The vulnerability could be used for DOS attacks

Jan 14, 2016 15:03 GMT  ·  By

Canonical has published details about a DHCP vulnerability that has been found and repaired in Ubuntu 15.10, Ubuntu 15.04, Ubuntu 14.04 LTS, and Ubuntu 12.04.

Most of the security issues that are patched with this kind of updates don’t actually become public since they don’t normally qualify as important enough. Some of the ones that do become famous, like an OpenSSL exploit, for example, are actually already patched and closed when users find out about them.

A pretty nasty DHCP bug (Dynamic Host Configuration Profile), which could allow users to experience Denial-of-Service attacks, has been closed and the Ubuntu systems have already received the patch.

“Sebastian Poehn discovered that the DHCP server, client, and relay incorrectly handled certain malformed UDP packets. A remote attacker could use this issue to cause the DHCP server, client, or relay to stop responding, resulting in a denial of service," reads the security notice.

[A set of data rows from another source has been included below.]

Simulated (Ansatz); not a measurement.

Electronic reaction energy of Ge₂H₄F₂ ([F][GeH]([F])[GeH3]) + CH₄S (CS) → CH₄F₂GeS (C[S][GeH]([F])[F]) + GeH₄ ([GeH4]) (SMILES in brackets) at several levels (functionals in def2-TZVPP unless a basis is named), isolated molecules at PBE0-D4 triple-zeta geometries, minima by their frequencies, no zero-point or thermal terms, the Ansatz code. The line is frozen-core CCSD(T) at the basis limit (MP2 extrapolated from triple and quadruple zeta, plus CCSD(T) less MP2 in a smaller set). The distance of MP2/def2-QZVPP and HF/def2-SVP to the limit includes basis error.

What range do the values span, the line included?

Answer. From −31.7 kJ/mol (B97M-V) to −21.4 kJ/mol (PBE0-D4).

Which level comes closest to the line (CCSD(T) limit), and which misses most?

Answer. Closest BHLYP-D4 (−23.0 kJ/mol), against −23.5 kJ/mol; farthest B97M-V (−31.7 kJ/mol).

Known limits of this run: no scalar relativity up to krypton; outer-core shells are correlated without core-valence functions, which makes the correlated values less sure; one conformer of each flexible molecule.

For a more detailed description of the problems, you can see Canonical's security notification. Users have been advised to upgrade their systems as soon as possible.

The flaws can be fixed if you upgrade your system to the latest isc-dhcp-relay package specific to each distribution. To apply the patch, users will have to run the Update Manager application. In general, a standard system update will make all the necessary changes, and a restart is not required.